False Positive 10—That Religious Affections Dispose Persons with their Mouths to Praise and Glorify God.


Tuesdays with Edwards!

For those who might be just joining us….

A Treatise Concerning
Religious Affections is one of Edwards’ most widely read and influential works, and has come to be viewed as a classic in Christian literature; its popularity and influence attested to by the fact that since its original publication in 1746 it has never been out of print.

In the second part of his book, Edwards outlines twelve signs which neither prove nor disprove one’s affections to be truly gracious. For each of these signs, Edwards shows why a spiritually healthy Christian would and even should exhibit these signs; and then shows why it should not be looked at as a certain sign that it is a proof of saving grace…though sometimes he reverses the order and does the negative before the positive.

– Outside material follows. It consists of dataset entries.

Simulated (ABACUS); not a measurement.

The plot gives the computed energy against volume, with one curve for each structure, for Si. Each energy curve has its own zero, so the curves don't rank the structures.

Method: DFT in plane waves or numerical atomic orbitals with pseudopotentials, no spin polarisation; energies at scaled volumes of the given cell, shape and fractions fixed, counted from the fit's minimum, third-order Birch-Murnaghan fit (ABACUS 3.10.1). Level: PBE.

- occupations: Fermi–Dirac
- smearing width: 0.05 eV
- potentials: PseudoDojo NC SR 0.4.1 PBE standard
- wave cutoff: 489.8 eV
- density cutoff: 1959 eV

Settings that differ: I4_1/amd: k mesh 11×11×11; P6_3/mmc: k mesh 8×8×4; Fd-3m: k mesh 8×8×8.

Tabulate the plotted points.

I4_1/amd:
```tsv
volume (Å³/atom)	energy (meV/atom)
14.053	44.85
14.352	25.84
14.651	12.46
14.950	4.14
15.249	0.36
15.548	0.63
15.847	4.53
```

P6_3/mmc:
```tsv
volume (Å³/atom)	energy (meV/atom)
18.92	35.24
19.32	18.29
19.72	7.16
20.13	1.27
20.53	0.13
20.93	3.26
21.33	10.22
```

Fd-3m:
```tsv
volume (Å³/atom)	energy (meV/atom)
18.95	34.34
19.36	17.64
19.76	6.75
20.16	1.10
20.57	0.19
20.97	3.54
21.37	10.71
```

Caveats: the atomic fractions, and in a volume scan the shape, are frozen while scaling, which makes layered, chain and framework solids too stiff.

So far we have seen that Edwards believed it doesn’t prove one way or the other that religious affections are truly spiritual because:

  1. They are raised very high.
  2. They have great effects on the body.
  3. They cause one to talk a lot about God and religion.
  4. They inexplicably come about.
  5. They come with passages of Scripture being brought to mind.
  6. That there is an appearance of love in them.
  7. That there are many kinds of religious affections together.
  8. That they come in a specific or commonly experienced order.
  9. That they dispose people to spend much time in religious activity.

In today’s post, Edwards gives his tenth false positive: “that they much dispose persons with their mouths to praise and glorify God.”

You can read Religious Affections in its entirety at www.edwards.yale.edu. This selection is from Religious Affections, ed. John E, Smith, The Works of Jonathan Edwards, vol. 2 (New Haven: Yale University Press, 1959) Pages 165-167.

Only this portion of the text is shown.